Wednesday, July 16, 2025

Tomb of the Immortal Grolk

 Tomb of the Immortal Grolk















Tomb of the Immortal Grolk is a one page dungeon I've made for this year's

One Page Dungeon contest. You can download it for free HERE.

I'm reasonably happy with it although I haven't had a chance to play test it yet - I've had plenty of time to sit and draw lately but not much opportunity to get my players together.

I've had the idea of a giant rolling head that fills passages and turns the dungeon into some sort of reverse Pac-Man game for a while. The theme of this contest being 'Never split the party' was a good prompt to flesh it out. 

Hopefully GMs can piece together a flow for the dungeon from what's on the page (that's the point of one pagers right?) but I'm going to be indulgent and lay out a few thoughts on what I'm going for in this blog post. 

Lore: 

I imagine Grolk as an endlessly regenerating, destructive and creative force much like mythological giants such as Ymir or Pangu. I think even Grolk's destructive acts are generative in ways that mirror natural events e.g. volcanic eruptions creating fertile farmland, supernovas generating more complex elements etc.  

The image I have in my head is Grolk splitting the moon with his axe and a dark ocean of nightmares pouring down over 'earth'. 

Such violent, creative events are pretty inconvenient if you're already alive and trying to build a society. I imagine the forces of order or balance did their best to decommission the non-stop novelty machine that was Grolk. 

This sort of epic backstory suggests an enormous scale for Grolk that isn't quite matched by what looks like a 10ft diameter head and a... 9ft? axe - but maybe Grolk's physiology is fairly elastic. Maybe the axe changes size like Sun Wukong's staff. 

Factions: 

Like a dutiful osr/nsr accolyte I want there to be a counterbalance of forces and motivations existing in this dungeon before the party are dropped in it. 
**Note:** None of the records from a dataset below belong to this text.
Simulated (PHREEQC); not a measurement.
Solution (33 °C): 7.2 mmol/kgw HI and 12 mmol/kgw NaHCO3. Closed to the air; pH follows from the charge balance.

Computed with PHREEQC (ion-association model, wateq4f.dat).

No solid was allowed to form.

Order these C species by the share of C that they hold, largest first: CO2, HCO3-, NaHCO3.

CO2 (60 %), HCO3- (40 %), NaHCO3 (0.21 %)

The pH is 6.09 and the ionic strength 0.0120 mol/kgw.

 I see three potential factions here:

1. Grolk -  Dismembered both physically and psychologically and and striving to be whole. Endless apetite, maximum chaos. 

2. The Tomb Builders The Spiders - Since the spiders are activiely subduing Grolk with venom and webs it follows that this is a mission they are dedicated to. All I say on the sheet is that they're telepathic but I actually think they'd be something like a monastic order - dutifullly guarding this ancient threat in an almost ritualised way. They may even hold ceremonies down there. I don't know how you get from the statues in the corridors above to spider monks but it's fun to think about. So they're faction number two - dedicated to keeping Grolk subdued. But they're also spiders - giant hungry spiders that would love some diversity in their diet. 

3. The Fachans - A Fachan is a one eyed, armed and legged scottish monster. In this dungeon they're little and made out of adventurers that've been bisected by Grolk's axe. If I got split into two, wretched, little weirdos I'd want to get back to normal. I don't think that's an option for most fachan's here. Perhaps their other half was eaten by a spider, or has been further split into worms, that were then eaten by other fachans. It'd be a pretty rough situation. They could jump into Grolk's mouth with any another fachan and be reborn as some 'new' person but that might not be the easiest choice to make. So they're here, surviving, burrowed into the walls to stay out of the way of the head and the axe and the spiders. I think their role could be as merchants of a sort. Their tunnels emerge near a 'town' and they've probably horded any equipement dropped in the dungeon. They could barter with the PC's to supply things like rope or light sources. I particularly like the Oubliette for this. Instead of just being trapped a PC could bargain with some fachans, through the hole in the wall, to get something that might help them. I'm not entirely sure if they'd eat a helpless adventurer... 

Why is the party here? 

  1. They've been pushed down the hole by townspeople as punishment for crimes they may or may not be guilty of. 
  2. They heard their was loot down here (there is).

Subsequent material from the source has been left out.